Spectral click is a multispectral light sensing device, which uses the state-of-the-art sensor IC for a very accurate chromatic white color sensing. Spectral click provides a direct reading of the XYZ color coordinates, consistent with the CIE 1931 2° Standard Observer color coordinates. It provides the mapping of the XYZ coordinates to the x, y (Y) coordinates of the two-dimensional color gamut, and it scales them to the CIE 1976 u'v' coordinate system. This click board also provides accurate Correlated Color Temperature (CCT) measurements and color point deviation from the black body curve for white light color, in u'v' coordinate system. Additionally, Spectral click features the Near-IR (NIR) wavelengths sensing channel, as well as two programmable LED channels with a constant current.

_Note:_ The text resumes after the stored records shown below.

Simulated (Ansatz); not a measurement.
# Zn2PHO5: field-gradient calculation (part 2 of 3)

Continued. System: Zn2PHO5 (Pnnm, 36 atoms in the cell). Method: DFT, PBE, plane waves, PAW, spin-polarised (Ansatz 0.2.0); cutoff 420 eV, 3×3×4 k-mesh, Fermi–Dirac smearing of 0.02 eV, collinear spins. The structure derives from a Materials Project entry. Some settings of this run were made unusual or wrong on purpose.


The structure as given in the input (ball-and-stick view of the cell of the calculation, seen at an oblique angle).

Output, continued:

The onboard sensor has minimal drift over time and with temperature, which makes it very reliable, even after long periods of time. The integrated temperature sensor compensates for all the thermal influences from the environment. Equipped with such an advanced multispectral sensor IC, Spectral click can be used in various applications used for color measurement, color matching, identification, tuning, calibration. Essentially - for all the professional grade applications that require a high degree of color recognition accuracy, especially for the white light coloration sensing, with a great accuracy and consistency.
How does it work?
The multispectral sensor IC used on the Spectral click is the AS7261, an XYZ chromatic white color sensor + NIR with electronic shutter and smart interface. This is a very advanced multispectral sensor, which integrates a 6 photodiodes array element. Every photo element is filtered through the Gaussian filters, implemented through the nano-optic deposited interference filter technology, designed to meet the X, Y, Z standard observer filter characteristics, compliant with the CIE 1931 standard. This technology ensures minimal drift of the color readings and the temperature stability. It should be noted that the filter accuracy will be affected by the angle of incidence, determined by an integrated aperture and the internal microlenses, which is ±20.5° for the AS7261 IC.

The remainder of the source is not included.